The largest underwater restaurant in the world has opened in the Maldives – and it was designed and built by New Zealanders. Kiwis Brook Sabin and Radha Engling head underwater to show you around.
The world’s largest underwater restaurant – designed and built by Kiwis – gave us quite the welcoming party.
A turtle, stingray, shark and pufferfish swam casually below the walkway heading to the restaurant. At the end of the jetty – a spiral staircase led us to one of the best experiences we’ve ever had.
Hurawalhi resort is the latest in a long line of jaw-dropping luxury retreats to open in the Maldives. And competition in the picturesque Indian Ocean archipelago has super-sized in recent years. We’re talking things like private islands with butlers, even a two-storey overwater bungalow with a water slide from the roof.

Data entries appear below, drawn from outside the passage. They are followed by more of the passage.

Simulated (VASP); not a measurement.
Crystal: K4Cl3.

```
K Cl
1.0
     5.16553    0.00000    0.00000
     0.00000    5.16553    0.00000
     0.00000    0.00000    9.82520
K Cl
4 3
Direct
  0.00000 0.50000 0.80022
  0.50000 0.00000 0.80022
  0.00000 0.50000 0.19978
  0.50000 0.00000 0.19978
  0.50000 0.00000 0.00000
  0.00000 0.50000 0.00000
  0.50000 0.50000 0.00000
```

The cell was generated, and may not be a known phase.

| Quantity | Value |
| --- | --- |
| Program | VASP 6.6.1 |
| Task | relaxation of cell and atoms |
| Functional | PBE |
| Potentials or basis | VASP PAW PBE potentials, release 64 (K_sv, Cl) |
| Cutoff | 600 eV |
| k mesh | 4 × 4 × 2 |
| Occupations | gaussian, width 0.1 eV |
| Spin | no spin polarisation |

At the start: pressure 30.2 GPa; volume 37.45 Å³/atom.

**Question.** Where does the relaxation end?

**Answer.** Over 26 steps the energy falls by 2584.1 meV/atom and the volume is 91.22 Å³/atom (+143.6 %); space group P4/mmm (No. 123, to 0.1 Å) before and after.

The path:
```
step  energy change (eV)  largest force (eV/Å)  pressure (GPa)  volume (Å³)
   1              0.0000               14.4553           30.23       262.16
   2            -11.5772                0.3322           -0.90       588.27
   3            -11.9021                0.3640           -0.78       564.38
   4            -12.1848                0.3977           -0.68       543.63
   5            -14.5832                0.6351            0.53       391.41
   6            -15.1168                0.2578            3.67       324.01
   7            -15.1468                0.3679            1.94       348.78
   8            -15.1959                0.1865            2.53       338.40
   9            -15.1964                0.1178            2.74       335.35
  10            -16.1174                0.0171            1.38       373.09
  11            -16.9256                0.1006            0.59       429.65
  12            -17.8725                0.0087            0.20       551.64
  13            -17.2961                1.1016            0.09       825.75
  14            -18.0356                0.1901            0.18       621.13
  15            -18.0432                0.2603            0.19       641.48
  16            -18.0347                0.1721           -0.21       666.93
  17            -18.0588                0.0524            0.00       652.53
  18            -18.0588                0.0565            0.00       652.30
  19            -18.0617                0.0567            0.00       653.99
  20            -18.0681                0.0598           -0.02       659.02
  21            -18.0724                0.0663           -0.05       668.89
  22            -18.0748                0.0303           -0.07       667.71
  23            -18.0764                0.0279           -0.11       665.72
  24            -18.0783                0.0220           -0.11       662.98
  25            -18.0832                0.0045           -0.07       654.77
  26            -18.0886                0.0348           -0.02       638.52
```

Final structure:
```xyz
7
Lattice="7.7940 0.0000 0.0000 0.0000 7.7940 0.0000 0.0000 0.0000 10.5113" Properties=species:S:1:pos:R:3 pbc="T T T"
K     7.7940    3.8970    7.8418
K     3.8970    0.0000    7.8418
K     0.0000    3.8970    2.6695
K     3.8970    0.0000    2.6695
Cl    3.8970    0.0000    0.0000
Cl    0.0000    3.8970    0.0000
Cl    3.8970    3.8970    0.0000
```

But instead of going up, Hurawalhi went down. Five point eight metres below the surface to be exact. And it’s worked in creating attention; making headlines around the world.
Our journey underwater started with a 45-minute seaplane flight from the country’s capital – giving us a spectacular bird’s eye view of dozens of the 1200 islands that make up the Maldives. With a bit of a rough thud, our plane came to a stop next to the tiny atoll of Hurawalhi.
Where is it? A few people were peering out the plane’s small windows to try and find the island’s star attraction. The only clue was a large building at the end of a jetty, and branching off that a small turret – home to the stairwell descending deep underwater.
The island is a celebration of all things luxury – forget staying on land, two-thirds of the rooms are lavish overwater bungalows. Below them, the ocean is teeming with fish; by far the best snorkelling we experienced in our month exploring the Maldives.
That brings me back to our welcoming party at the restaurant. A day after our arrival, we had a dinner booking underwater. The restaurant seats just eight couples, so is often booked a week or more ahead.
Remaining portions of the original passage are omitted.